The truth about Bill de Blasio: Ignore the Clinton “marriage” hype

The progressive new mayor worked for both Clintons. Their “embrace” just means they’re all good politicians

Published January 2, 2014 8:58PM (EST)

Bill Clinton speaks as Mayor-elect Bill de Blasio waits to take the oath of office, City Hall, Jan. 1, 2014, in New York.       (AP/Frank Franklin Ii)
Bill Clinton speaks as Mayor-elect Bill de Blasio waits to take the oath of office, City Hall, Jan. 1, 2014, in New York. (AP/Frank Franklin Ii)

It’s supposed to be a new year, 2014, but does anyone else feel like it’s 2007? The one big national political story that broke over the holiday, the inauguration of progressive New York Mayor Bill de Blasio, is mostly being hyped for what it tells us about Hillary Clinton’s presidential hopes. Haven’t we done this already?

Seven years ago, the nation’s politics got pulled into a sinkhole of analyzing every political development and every political leader in terms of its relationship to Clinton’s candidacy. She was up, she was down; she can’t win; she’s invincible; she’s rallied major leaders behind her; major leaders are abandoning ship; she’s intimidating newbie Barack Obama; Obama has her on the ropes. That last story turned out to be true, eventually.

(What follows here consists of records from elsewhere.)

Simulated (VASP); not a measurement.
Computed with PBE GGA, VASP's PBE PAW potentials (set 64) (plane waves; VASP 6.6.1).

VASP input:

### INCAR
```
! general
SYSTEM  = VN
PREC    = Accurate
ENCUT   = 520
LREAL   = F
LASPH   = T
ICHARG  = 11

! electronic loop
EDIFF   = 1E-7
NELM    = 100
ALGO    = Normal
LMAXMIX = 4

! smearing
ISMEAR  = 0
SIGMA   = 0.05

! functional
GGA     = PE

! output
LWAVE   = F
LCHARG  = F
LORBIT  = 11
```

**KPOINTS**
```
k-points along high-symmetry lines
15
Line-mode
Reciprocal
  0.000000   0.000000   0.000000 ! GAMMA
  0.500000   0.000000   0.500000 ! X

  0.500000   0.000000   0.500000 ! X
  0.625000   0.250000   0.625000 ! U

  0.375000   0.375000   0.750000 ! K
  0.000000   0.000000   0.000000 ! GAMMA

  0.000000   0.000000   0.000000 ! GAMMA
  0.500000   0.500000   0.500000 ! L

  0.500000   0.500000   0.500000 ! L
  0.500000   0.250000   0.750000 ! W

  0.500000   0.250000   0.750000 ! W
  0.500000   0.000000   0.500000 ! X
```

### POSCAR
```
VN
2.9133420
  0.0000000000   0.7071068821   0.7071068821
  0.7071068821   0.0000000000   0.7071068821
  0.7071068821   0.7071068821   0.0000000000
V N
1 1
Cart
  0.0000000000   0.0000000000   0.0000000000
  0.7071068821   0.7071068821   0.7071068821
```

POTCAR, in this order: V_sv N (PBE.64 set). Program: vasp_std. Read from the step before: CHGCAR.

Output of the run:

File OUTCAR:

Now it’s de Blasio’s turn to see his innovative administration reflected in Clinton’s glory, almost three years before 2016 and before she’s even announced her candidacy. Politico covered “The Clinton-De Blasio political marriage” before the inauguration. The day after, the Washington Post’s Dan Balz asked: “Is New York’s De Blasio prompting a political repositioning by the Clintons?”

Balz summarized Hillary Clinton’s alleged dilemma thusly:

Will she be able to be true to the New Democrat ideals that brought her husband to power and also accommodate the energy pulsing through the party’s progressive wing?

But Balz’s coverage, and that of a lot of other reporters, presumes both Clintons’ political views are preserved in amber, with Hillary’s headbands, perhaps. In fact, all of the parties in this "marriage" have evolved politically over the years. Bill and Hillary Clinton cut their teeth in the George McGovern campaign. They opposed the Vietnam War and supported civil rights; they stood firmly on their party’s left. Bill de Blasio supported the Sandinista revolution in Nicaragua – and then went to work for the Clinton administration. All three of them have moved from the left to the center, de Blasio arguably least of all.

The Clintons’ embrace of de Blasio, or his of them, isn’t surprising in any way. He worked, under Andrew Cuomo, in Clinton’s Department of Housing and Urban Development. When Hillary Clinton ran for Senate from New York, he was her campaign manager, although in truth he shared power with a lot of other Clintonland potentates.  Now the Clintons run a global foundation in de Blasio’s city.  Frankly, I can imagine Clinton swearing in virtually any Democrat who became New York’s mayor.

A lot of the coverage exaggerates the gulf between the Clintons’ political views and de Blasio’s. The new mayor has already disappointed some on the left by appointing Rudy Giuliani’s police commissioner, Bill Bratton, and making Goldman Sachs' Alicia Glen in charge of his housing policy. De Blasio was never as far left as Rupert Murdoch’s New York Post would have you believe.

Clinton’s “New Democrat ideals,” as referenced by Balz, were time- (and to a degree, place-) specific: the aftermath of the Reagan revolution, when Democrats had been devastated in the South and among white working-class voters, and had lost the White House in four out of five elections. It is not to embrace all of Clinton’s slick maneuvering on race, crime and welfare to say some of it was a reasonable political course correction: Clinton engaged with the notion that while government should correct the excesses and inequities of the market, the market might have something to teach government, too. (It turned out to be much less than he thought.)

I’ve written before, many times, that both Clintons are too close to Wall Street for my taste. But Bill Clinton has always been someone who tries to bridge progressive and centrist Democrats, which is how he won in 1992. It is no surprise that he would welcome a chance to align himself with what de Blasio represents in 2014. “I strongly endorse Bill de Blasio’s core campaign commitment to shared opportunities,” Clinton declared at the inauguration, “and this inequality problem bedevils the entire country.”

Certainly Hillary Clinton needs to reckon with the wave of economic populism de Blasio represents. I believe she can, and I assume she will. But if she makes preschool education a core of her candidacy, well, that’s not borrowing from de Blasio (who made universal pre-kindergarten a core platform of his campaign). Clinton was the chair of the board of the Children’s Defense Fund in the 1980s and has always been an advocate of publicly funded early childhood education. If Clinton chooses to make the most of this populist moment, she can look to her own past as well as her future.

Both the left and the right manage to caricature the Clintons as soulless political opportunists.  I see them as good politicians with mostly progressive values who will run as far to the left as they think leaves them electable. That describes de Blasio, too. I’d have been more surprised if the Clintons hadn’t been center stage on the new mayor’s big day.